Any attempt to try and create some sort of catch-all filter like this will always fail and in addition, since you always "corrupt" the data, you will be in trouble when you really need to accept a piece of data with a "dissalowed" character or character sequence.
You really need to read around the subject of web security a bit and fully understand common attacks such as (a minimum of) cross-site scripting, cross-site request forgery and sql injection.
You need to take a 2-pronged approach to using user-provided data in a safe way. This is to
Think of the process like this:
- Validate and reject data on the way in.

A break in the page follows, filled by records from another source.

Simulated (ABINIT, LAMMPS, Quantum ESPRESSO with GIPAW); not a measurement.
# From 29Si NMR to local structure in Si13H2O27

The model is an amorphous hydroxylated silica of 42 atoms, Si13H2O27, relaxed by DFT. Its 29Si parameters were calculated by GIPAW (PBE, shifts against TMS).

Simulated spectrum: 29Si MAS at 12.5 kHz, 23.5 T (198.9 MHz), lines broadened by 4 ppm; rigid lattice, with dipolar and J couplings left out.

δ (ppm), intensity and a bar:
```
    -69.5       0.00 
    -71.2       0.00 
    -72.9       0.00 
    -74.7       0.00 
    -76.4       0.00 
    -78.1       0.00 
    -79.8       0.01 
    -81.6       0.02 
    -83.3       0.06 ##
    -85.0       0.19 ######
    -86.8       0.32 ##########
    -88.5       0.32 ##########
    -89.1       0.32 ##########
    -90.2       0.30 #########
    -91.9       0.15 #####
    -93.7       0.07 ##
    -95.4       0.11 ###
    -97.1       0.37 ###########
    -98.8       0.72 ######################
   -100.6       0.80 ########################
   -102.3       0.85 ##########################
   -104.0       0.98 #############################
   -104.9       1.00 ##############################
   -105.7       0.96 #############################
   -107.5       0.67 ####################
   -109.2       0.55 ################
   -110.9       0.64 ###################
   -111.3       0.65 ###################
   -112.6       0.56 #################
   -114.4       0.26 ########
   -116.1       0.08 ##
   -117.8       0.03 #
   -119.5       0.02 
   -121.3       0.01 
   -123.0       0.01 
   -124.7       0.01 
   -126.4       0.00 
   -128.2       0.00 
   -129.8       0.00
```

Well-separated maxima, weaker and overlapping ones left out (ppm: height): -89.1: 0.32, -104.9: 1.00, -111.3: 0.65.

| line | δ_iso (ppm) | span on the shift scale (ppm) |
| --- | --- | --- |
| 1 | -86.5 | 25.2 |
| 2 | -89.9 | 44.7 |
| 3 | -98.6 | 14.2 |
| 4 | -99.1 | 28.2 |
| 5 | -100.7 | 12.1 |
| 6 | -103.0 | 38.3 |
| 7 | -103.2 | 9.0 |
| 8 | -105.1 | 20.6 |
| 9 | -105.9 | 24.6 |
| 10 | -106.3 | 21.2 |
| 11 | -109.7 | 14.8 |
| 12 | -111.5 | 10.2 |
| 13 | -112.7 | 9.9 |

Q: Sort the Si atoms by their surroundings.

- Encode data on the way out
Input Validation
Check each piece of input to ensure it only contains the right kind of data and fit within length and range boundaries -- ACCORDING TO THE MEANING OF EACH INIDIVIDUAL PIECE OF DATA --. i.e. ensure numbers only contain numeric digits. ensure years are within a sensible range, ensure strings are not overlong or blank, ensure filenames don't travese directories, ensure IDs only contain legal characters. etc.etc. etc.. The most important thing here, is wherever possible state what is allowed; DO NOT STATE WHAT IS DISSALOWED. Testing for what is allowed and rejecting everything else is known as whitelisting and is a good thing, as you know you will get clean data (or as near to it as is sensible). Looking for bad patterns and rejecting them is known as blacklisting and is a less safe idea. For black-listing to succeed, you need to ensure that your black-list is complete, and often this is basically an impossible task. In some limited contexts a black-list approach can be ueful, but only when you are as certain as you can be that the list is exhaustive.
Storing the data
Once you have only accepted clean data, save it in your variable or session. Maybe take an approach to variable-naming that indicates this data is now clean. The most important thing here, is that when we save this data, we have not yet changed it. This means that the data can be used in any context without us having "thrown anything away"
Output encoding
When you send the data to an external system - such as a filename, cookie, web page, file or saving in your own database - you must encode the data to ensure you do not break the language syntax or file format used in the output. It is here where the data can be transformed.
The transformation you need to perform on the data will be different according to how and where you use the data. Transforming a string for use in a windows filename is different for a linux filename, different again if being inserted into a PDF document, or web page or database etc. etc. etc. However, lets look at 2 examples in more detail:
Output to HTML
In the most common case of inserting a string into some HTML, you need to ensure that you do not allow the user to inject arbitrary content into the page, Not only does this allow them to edit the page that another user can see, but they can also inject code in the form of javascript that could do anything they want. This script will run as the user that views the page and could allow the attacker to steal their information and login credentials. This is called Cross-Site Scripting. The syntax rules of HTML and Javascript mean that you need to encode differently depending on where in the HTML you insert the user-data. There is a very valuable page at http://www.owasp.org/index.php/XSS%5F%28Cross%5FSite%5FScripting%29%5FPrevention%5FCheat%5FSheet that explains how to transform the data for the 6 different categories of places where you can insert a string into a HTML page.
Output to database
If you save user-data to the database, you effectively have to include the string in an SQL statement. You must ensure that you do not allow the user to change the meaning of the SQL statement and only be able to change the data values. If they can change the meaning of the statement, this is called SQL injection.
This is a special case, as although you can it solve the problem using output-encoding, you are better off using a technique called "bound parameters". This ensures that your data is always used as data and never as code when talking to the database. PHP supports bound parameters in a number of db libraries including "PDO" (cross-database) and "Mysqli" (MySQL). It should be noted that the "Mysql" library does not support bound-parameters.
There is much more information all over the net and in StackOverflow about Cross-Site scripting (XSS) and and SQL injection (SQLi) and it is well worth reading around the subject. There are of course many other types of attack, but if you follow the process above you should minimise your risks. It is not unreasonable for data-validation and encoding routines to make up a significant part of a secure web appplication. But you have to biuld the security methodology into your standard working process. Adding it as an afterthought is much more difficult. Sometimes look back at your validation code for a particular function and think whether you could add some more rules. There's always going to be something you miss first time round.